Why Rutherford scattering reveals nuclear charge
Alpha particles are positively charged. If the positive charge in the atom were spread out over a large volume, large-angle deflections would be rare and weak. Instead, Rutherford found that some alpha particles were deflected through very large angles, and a tiny fraction even bounced almost straight back. That result strongly implied that the positive charge was concentrated in a very small central nucleus. Once the electrostatic interaction is modeled with Coulomb’s law, the scattering pattern and turning point distance become direct clues to the target charge Z.
A useful practical interpretation is this: the larger the target charge number, the stronger the electrostatic repulsion. That means for the same projectile and the same initial energy, a higher-Z nucleus causes the alpha particle to stop farther away. Conversely, if you know how close the alpha particle gets, you can infer how much positive charge the nucleus must have.
Step-by-step method for calculating the charge of a nucleus
- Identify the projectile charge number z.
- Convert the projectile kinetic energy into joules if needed.
- Convert the closest-approach distance into meters if needed.
- Use the formula Z = Kr / (kze²).
- Round to the nearest integer if the context expects an atomic number.
- Compare the result with the periodic table to identify the likely element.
Worked example
Suppose an alpha particle with kinetic energy 5.30 MeV approaches a nucleus head-on and reaches a distance of closest approach of 42.9 fm. Because the projectile is an alpha particle, z = 2. Using the standard nuclear physics shortcut:
K(MeV) = 1.44 zZ / r(fm)
we solve for Z:
Z = K r / (1.44 z) = (5.30 × 42.9) / (1.44 × 2) ≈ 79.0
The nearest integer is 79, which corresponds to gold, Au. This matches the famous gold-foil experiment often associated with Rutherford scattering.
| Target Element | Atomic Number, Z | Approximate Closest Approach for 5.30 MeV Alpha, fm | Relative Coulomb Scattering Strength, proportional to Z² |
|---|---|---|---|
| Aluminum | 13 | 7.06 | 169 |
| Copper | 29 | 15.76 | 841 |
| Silver | 47 | 25.54 | 2209 |
| Gold | 79 | 42.90 | 6241 |
The distances above follow the classical head-on turning-point relation for a 5.30 MeV alpha particle. The relative scattering strength column uses the common Rutherford scaling idea that many Coulomb effects increase strongly with nuclear charge.

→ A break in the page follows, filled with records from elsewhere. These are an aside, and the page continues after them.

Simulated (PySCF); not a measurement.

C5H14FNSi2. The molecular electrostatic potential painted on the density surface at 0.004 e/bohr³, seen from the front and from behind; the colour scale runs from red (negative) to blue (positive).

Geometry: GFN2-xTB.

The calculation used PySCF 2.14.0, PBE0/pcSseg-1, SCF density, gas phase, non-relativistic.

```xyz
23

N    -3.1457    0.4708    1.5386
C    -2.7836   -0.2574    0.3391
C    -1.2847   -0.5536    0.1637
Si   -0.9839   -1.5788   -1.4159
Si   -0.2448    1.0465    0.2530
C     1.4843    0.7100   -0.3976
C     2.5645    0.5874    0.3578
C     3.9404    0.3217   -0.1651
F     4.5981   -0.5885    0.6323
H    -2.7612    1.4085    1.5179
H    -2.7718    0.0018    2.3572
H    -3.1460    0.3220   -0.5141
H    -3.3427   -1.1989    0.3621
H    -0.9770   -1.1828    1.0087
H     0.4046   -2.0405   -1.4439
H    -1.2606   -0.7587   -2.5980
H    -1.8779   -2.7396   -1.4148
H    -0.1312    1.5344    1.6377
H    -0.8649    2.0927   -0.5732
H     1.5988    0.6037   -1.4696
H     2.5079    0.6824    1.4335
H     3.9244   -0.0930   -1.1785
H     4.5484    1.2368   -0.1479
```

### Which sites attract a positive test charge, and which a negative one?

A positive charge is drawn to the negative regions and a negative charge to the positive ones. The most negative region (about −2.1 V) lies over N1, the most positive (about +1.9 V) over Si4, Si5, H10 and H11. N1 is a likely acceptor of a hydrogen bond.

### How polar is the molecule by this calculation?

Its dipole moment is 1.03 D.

What the graph in the calculator shows
The chart generated by the calculator plots the Coulomb potential energy versus separation distance. A horizontal line marks the projectile kinetic energy. Where the two are equal, the projectile reaches its turning point. This visual is extremely helpful because it shows the physics rather than just the algebra. If you increase the target charge, the Coulomb potential curve rises. If you increase the kinetic energy, the horizontal kinetic-energy line rises, letting the projectile get closer before turning around.
Assumptions behind the calculation
- The encounter is treated as a head-on collision or an equivalent closest-approach problem.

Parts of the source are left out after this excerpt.